You can set task specific slurm arguments within the decorator, e.g.,
@slurminade.slurmify(constraint="alggen03")
. These arguments are
directly passed to simple_slurm, such that all its arguments are
supported.
In order for slurminade to work, the code needs to be in a Python file/project shared by all slurm-nodes. Otherwise, slurminade will not find the corresponding function. The slurmified functions also must be importable, i.e., on the top level. Currently, all function names must be unique as slurminade will only transmit the function’s name.
Bad: Non blocking system calls
.. code:: python
import slurminade
import os
import subprocess
@slurminade.slurmify()
def run_shell_command():
# non-blocking system call
subprocess.Popen("complex call")
# BAD! The system call will run outside of slurm! The slurm task directly terminates.
instead use
.. code:: python
import slurminade
if __name__ == "__main__":
slurminade.sbatch(
"complex call"
) # forwards your call to simple_slurm that is better used for such things.

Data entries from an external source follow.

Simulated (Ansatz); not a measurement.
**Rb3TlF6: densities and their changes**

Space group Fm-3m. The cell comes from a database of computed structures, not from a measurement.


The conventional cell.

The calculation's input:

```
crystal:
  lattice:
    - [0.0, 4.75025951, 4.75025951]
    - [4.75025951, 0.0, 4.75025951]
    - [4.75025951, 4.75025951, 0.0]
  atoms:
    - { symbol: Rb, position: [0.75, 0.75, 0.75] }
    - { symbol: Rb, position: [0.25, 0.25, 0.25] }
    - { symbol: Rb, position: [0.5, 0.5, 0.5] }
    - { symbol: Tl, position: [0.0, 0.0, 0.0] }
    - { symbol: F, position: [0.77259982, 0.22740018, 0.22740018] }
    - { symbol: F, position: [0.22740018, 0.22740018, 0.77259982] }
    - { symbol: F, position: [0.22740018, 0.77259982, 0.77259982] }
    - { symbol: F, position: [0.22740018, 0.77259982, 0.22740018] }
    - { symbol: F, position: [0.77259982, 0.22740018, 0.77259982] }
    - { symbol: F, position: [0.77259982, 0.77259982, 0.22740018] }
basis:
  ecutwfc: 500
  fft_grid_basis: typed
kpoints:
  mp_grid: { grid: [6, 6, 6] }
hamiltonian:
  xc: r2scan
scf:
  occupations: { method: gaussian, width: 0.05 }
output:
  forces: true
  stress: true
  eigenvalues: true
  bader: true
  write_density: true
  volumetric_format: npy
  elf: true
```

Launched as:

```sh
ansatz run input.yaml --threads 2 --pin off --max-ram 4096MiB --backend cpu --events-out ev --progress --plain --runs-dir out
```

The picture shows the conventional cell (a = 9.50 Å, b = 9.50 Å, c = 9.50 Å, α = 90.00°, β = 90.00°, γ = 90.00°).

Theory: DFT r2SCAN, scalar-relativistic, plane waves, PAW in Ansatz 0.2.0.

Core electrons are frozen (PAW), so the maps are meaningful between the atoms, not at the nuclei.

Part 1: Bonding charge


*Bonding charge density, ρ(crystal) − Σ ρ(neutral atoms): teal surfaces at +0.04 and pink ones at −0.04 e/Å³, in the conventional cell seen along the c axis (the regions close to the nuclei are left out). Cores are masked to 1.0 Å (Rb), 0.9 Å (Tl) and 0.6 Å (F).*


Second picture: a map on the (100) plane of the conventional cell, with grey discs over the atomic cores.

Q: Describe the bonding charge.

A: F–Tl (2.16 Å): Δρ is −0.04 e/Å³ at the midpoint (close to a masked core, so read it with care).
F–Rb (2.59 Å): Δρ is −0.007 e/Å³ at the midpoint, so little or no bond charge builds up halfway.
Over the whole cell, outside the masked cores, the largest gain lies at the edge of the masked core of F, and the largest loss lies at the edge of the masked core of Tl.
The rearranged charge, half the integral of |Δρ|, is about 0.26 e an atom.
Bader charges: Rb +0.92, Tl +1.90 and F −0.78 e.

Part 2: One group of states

Bad: Global variables in the ``__main__`` part
.. code:: python
import slurminade
FLAG = True
@slurminade.slurmify() def bad_global(args): if FLAG: # BAD! Will be True because the main Part is not executed on the node. pass else: pass
if name == "main": FLAG = False bad_global.distribute("args")
instead do
.. code:: python
import slurminade
@slurminade.slurmify() def bad_global( args, FLAG ): # Now the flag is passed correctly as an argument. Note that only json-compatible arguments are possible. if FLAG: pass else: pass
if
, the node would also execute this part (slurminade will abort automatically)if name == "main": FLAG = False bad_global.distribute("args", FLAG)
..
.. warning:: The same is true for any global state such as file or database connections. You can use global variables, but be wary of side effects.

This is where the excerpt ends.